IDENTIFY 3 RECENT REFORMS/POLICIES IN EDUCATION FROM 1988 ONWARDS.

Authors Avatar by davaders (student)

IDENTIFY 3 RECENT REFORMS/POLICIES IN EDUCATION FROM 1988 ONWARDS.

THE 1988 EDUCATION REFORM ACT (Conservative):

Educational policy refers to the plans and strategies for education introduced by government through Acts of Parliament together with instructions and recommendations to schools and local education authorities. With growth through industrialisation the need for a more educated workforce increased and from the late 19th century the state became more involved in education. Acting on the recommendations of the 1987 Black Report, the British government brought in the 1988 Education Act (Baker Act). Parents became 'customers' and pupils became both clients and 'products'. What is especially important about this act is that it involved increased state control, not over the form of education but also of its content. This act was supported by the New Right (Conservatives), influenced by their functionalist perspective, the main aims of the act were:

  • To match education more closely to economic need through a host of policies which collectively were New Vocationalism , as well as introducing mandatory work experience along with the creation of Vocational qualification such as the NVQ and GNVQ.
  • Raise the standards of education in the UK by applying “free market” principles.

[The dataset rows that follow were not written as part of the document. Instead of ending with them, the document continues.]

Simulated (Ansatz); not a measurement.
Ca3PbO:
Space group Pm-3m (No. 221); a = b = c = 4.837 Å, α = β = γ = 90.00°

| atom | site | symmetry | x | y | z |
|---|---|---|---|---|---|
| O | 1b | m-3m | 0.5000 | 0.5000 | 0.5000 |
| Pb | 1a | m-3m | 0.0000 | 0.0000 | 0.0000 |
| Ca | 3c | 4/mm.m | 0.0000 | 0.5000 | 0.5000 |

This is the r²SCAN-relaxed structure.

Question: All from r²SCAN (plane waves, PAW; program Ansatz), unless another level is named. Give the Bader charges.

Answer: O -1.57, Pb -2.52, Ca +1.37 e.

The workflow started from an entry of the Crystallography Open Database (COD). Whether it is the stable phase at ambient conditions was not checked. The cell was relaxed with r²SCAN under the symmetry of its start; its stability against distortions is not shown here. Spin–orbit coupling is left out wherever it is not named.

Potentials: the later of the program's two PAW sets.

With the new right thinking heavily influenced by their faith in free market principles, the laws of supply and demand were introduced through ‘Marketistaion’ , which they argued would lead to competition between providers (schools) and was seen as the most efficient and rational way of encouraging quality and value for money, even though these principles successfully applied to the business world the Conservatives saw no reason why it could not be applied to public services such as healthcare or education. The Key Market principles would be delivered through efficiency, quality and competition. 

The principles:

  • Increase competition between education suppliers.
  • Give customers product choice.
  • Regulate the product.
  • 'Bad' product will be eliminated by the market.
  • Result: greater efficiency and improved product and customer satisfaction.

 With the implementation of marketisation, a great deal of emphasis was placed on ‘parent power’ which was giving the parents and student the ability to choose schools rather than the other way around. Before the 1988 Act, entry to schools was based on catchment areas where schools did not have to compete for children, however after 1988, catchment areas still existed but parents had the right to go outside them. This essentially meant that schools became service providers and parents and children were the customers with the ability to choose where they shop.  This led onto ‘formula funding’ being put in place where schools were allocated money on the basis of the amount of students they attracted. It was thought that in doing this standards would be raised for all schools. As we can see the driving force behind marketistaion was parental choice, but for this to be effective the 1988 act introduced a number of measures aimed at making schools more accountable and the fact that schools were now required to publicise their performance through the following measures:

  • Standard Assessment Tasks (SATs) taken at the age of 14 (and later extended to ages 7 and 11) - these tested progress in the core subject areas of English, Maths and Science.
  • League Tables, which to be published annually, ranking schools by their results in SATs, GCSEs and A-Levels.
  • The introduction of OFSTED (the Office for Standards in Education), a government watchdog whose responsibility is to formally inspect schools on a regular basis and report their findings in publicly available reports.
  • Prospectuses produced by schools and made available to all parents on request.

These core view point aimed to give parents more accurate and reliable information when deciding on a school and thus ensuring their choice was meaningful and driven by the idea of marketisation. Along with more choice for parents, government also encouraged different types of schools aiming to introduce diversity to the educational marketplace and expand the amount of choice available for the parents. The most prominent of these new schools were:

 Grant-Maintained Schools- Schools were allowed to ballot parents and - assuming that sufficient votes were cast- “opt out” of LEA control. Governors and Head teachers in these schools were given funding directly by the government, affording them additional power over employment of staff, curriculum and purchase of goods and services. In addition, these schools could chose to specialize in particular subjects or types of student - often “the more academically able”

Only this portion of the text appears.